So I guess it's tolerable if I make a comment: )

I've checked out the "mh-state-dev" branch of
<https://github.com/secure-migration/resume-from-efi-edk2.git>. It has
80 commits on top of edk2 master (base commit: d5339c04d7cd,
"UefiCpuPkg/MpInitLib: Add missing explicit PcdLib dependency",
2020-04-23).

These commits were authored over the 6-7 months since April. It's
obviously huge work. To me, most of these commits clearly aim at getting
the demo / proof-of-concept functional, rather than guiding (more
precisely: hand-holding) reviewers through the construction of the feature.

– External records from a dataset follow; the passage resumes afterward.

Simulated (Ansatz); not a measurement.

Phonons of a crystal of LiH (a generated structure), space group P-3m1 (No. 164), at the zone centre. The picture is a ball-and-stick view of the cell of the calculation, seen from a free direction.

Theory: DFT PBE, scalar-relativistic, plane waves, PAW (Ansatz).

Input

In my opinion, the series is not upstreamable in its current format
(which is presently not much more readable than a single-commit code
drop). Upstreaming is probably not your intent, either, at this time.

I agree that getting feedback ("buy-in") at this level of maturity is
justified from your POV, before you invest more work into cleaning up /
restructuring the series.

My problem is that "hand-holding" is exactly what I'd need -- I cannot
dedicate one or two weeks, as an indivisible block, to understanding
your design. Nor can I approach the series patch-wise in its current
format. Personally I would need the patch series to lead me through the
whole design with baby steps ("ELI5"), meaning small code changes and
detailed commit messages. I'd *also* need the more comprehensive
guide-like documentation, as background material.

Furthermore, I don't have an environment where I can test this
proof-of-concept (and provide you with further incentive for cleaning up
the series, by reporting success).

So I hope others can spend the time discussing the design with you, and
testing / repeating the demo. For me to review the patches, the patches
should condense and replay your thinking process from the last 7 months,
in as small as possible logical steps. (On the list.)

I really don't want to be the bottleneck here, which is why I would
support introducing this feature as a separate top-level package
(AmdSevPkg).

Thanks
Laszlo